Don The Beachcomber

Whenever I drive down Pacific Coast Highway,  I pass Don the Beach Combers Don the Beachcomberrestaurant. Don’s is not really new like most would think, the history of the Don’s goes back to the 1930s. The Founder was born Ernest Raymond Beaumont Gantt in Limestone County Texas in 1907 and left home in 1926 and traveled around the word including the islands of the Caribbean and the South Pacific. He was a former bootlegger during prohibition and in 1934 opened up Don’s Beachcomber cafe in Hollywood and a later changed the name to Don the Beachcomber along with his name to Don Beach. Don’s gained popularity due to it’s tropical decorated theme and wonderful tiki drinks made from various rums and Don’s own secret recipe.

Don had several exotic drinks that patrons loved such as the Zombie, Navy Grog, Tahitian Rum Punch and many other cocktails along with what customers considered wonderful cuisines but were nothing more than standard Cantonese dishes served with flair. There were several chains of Don’s across the country with the help of his wife in the 1940’s and 1950’s but his competitor Trader Vic’s ( another Tiki themed restaurant) had more locations then Don’s and both of them claimed they invented the Mai Tai.
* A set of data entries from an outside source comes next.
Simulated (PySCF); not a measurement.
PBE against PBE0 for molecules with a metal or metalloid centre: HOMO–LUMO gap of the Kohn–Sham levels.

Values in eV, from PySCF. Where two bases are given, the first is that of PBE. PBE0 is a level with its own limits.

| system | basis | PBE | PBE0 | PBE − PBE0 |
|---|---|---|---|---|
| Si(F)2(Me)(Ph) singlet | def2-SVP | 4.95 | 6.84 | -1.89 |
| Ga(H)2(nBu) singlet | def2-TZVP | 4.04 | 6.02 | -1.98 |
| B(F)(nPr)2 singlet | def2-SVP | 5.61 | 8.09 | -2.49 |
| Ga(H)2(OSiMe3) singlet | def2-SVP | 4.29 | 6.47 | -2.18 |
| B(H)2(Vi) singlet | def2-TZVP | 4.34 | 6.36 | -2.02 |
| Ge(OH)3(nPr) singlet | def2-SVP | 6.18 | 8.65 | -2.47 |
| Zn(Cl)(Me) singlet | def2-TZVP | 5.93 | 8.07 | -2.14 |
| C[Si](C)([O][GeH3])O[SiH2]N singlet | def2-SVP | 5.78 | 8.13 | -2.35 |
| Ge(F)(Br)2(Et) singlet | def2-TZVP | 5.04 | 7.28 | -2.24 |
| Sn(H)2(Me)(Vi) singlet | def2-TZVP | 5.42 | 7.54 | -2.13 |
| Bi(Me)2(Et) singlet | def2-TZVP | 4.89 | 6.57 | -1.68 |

Gantt Divorced his wife and business partner in the 1950s and because she had control over the restaurants he wasn’t allowed to open any more locations in the United States so moved to Hawaii before Statehood to continue his operation. He settled in Waikiki and opened up his Polynesian Village and International Marketplace in Honolulu and had his office up in the center of a giant Banyan tree. He also built an elaborate houseboat in hopes it would catch on as floating housing in Hawaii but it never did and he lived and retired in it Moorea. It was destroyed later after several hurricanes and Don died later in Honolulu.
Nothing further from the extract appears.